Nineteen years after the tanker Exxon Valdez spilled some 258,000 barrels of oil into the pristine waters of Alaska's Prince William Sound, the debate still rages over how much Exxon should pay beyond the $3.4 billion it has already spent on cleanup.

On Wednesday, that question arrives at the US Supreme Court, where the justices must decide whether to uphold a $2.5 billion punitive-damages judgment against Exxon Shipping. It is said to be the largest punitive damages award ever sustained by a federal appeals court.

The case, Exxon Shipping Co. v. Grant Baker, is being closely followed by shipping executives, environmental activists, oil-industry officials, and commercial fishermen, among others. It has also attracted the attention of scholars monitoring the Supreme Court's emerging jurisprudence on excessive punitive damages.

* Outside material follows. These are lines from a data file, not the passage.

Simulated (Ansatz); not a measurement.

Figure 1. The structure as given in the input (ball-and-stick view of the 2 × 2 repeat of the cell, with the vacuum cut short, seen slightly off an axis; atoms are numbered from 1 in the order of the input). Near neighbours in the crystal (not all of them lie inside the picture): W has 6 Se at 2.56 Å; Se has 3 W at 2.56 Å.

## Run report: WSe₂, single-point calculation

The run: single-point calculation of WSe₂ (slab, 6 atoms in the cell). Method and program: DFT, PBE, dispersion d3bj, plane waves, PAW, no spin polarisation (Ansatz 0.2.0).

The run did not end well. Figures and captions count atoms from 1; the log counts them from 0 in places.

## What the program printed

Lawyers for Exxon offer three main arguments for invalidating the punitive damages.

Under maritime law, Exxon should not be held liable to pay punitive damages for the negligent acts of a tanker captain at sea unless there is evidence that Exxon directed or participated in grounding the tanker, they say.

Second, the Clean Water Act establishes a comprehensive regime to punish and deter illegal behavior that pollutes the nation's water resources. But Exxon lawyers say Congress did not include a provision in the act permitting punitive damages.

Third, the lawyers say punitive damages are unnecessary in a situation like the Exxon Valdez cleanup where Exxon has already willingly paid criminal and civil fines, penalties, compensatory damages, cleanup costs, and other expenses.

"The $3.4 billion Exxon has already paid is enough to deter anyone from anything," writes Washington lawyer Walter Dellinger in his brief to the court on behalf of Exxon Mobil Corp.

Some analysts note that the oil spill was an accident rather than a product of corporate greed. "This is not a case where Exxon was cutting costs to try to increase profits," says Theodore Frank, a legal expert at the American Enterprise Institute in Washington. "Exxon lost money on this. They are not trying to deliberately steer ships aground and lose their oil."

Others say Exxon's massive cleanup expenses are beside the point. The spill caused extensive damage, not only to the fragile environment but also to the lives of Alaskan residents.

"The implication that Exxon has somehow suffered enough is simply offensive," says Jennifer Gibbons, executive director of Prince William Soundkeeper, a clean-water watchdog group. "Exxon can never make these people whole. You can't replace 19 years of somebody's life," she adds.

"Fleecing a corporation? No. This is about accountability," Ms. Gibbons says. "The true significance of this case is the future accountability of corporate America to clean water."

The current Supreme Court case began in 1994, when a group of 32,677 Alaskans harmed by the oil spill sued Exxon seeking compensation and additional punishment for the oil giant.

At the heart of their case is the allegation that Exxon managers assigned command of the Exxon Valdez to a relapsed alcoholic, Joseph Hazelwood. They argued during a five-month trial that Captain Hazelwood was intoxicated when the ship ran aground. Exxon denied that Hazelwood was drunk, and he was found not guilty of that charge in a separate trial.

Nonetheless, the 1994 jury found that Hazelwood acted recklessly, and that Exxon also acted recklessly. The jury ordered Hazelwood to pay $5,000 in punitive damages, and directed Exxon to pay $5 billion. A federal appeals court later reduced those damages to $2.5 billion.

Exxon can easily afford to pay the damages, says David Oesting, an Anchorage, Alaska, lawyer representing the Alaskan residents, in his brief. The $2.5 billion verdict represents three weeks of Exxon's current net profits, he says.

In answer to Exxon's Clean Water Act argument, Mr. Oesting says the CWA was not the controlling statute during the 1994 trial. The trial judge determined that another statute, the Trans-Alaska Pipeline Authorization Act, was the appropriate law. Oesting says neither the TAPAA nor the CWA imposes limits on punitive damage suits.

Lawyers for the residents dispute claims that Exxon's compensation payments provide an effective deterrent to future oil spills. "The only money Exxon has paid above and beyond what an entirely innocent spiller would have paid for this oil spill was the $25 million criminal penalty for harming the environment," Oesting writes.

Exxon could have assigned a captain who was not an alcoholic to take the helm of the Exxon Valdez. But it decided instead to employ Hazelwood despite the risks, Oesting says.

"Alaskans who depended on the sound for their lives and their livelihoods had no way to protect themselves from Exxon's recklessness," Oesting writes in his brief.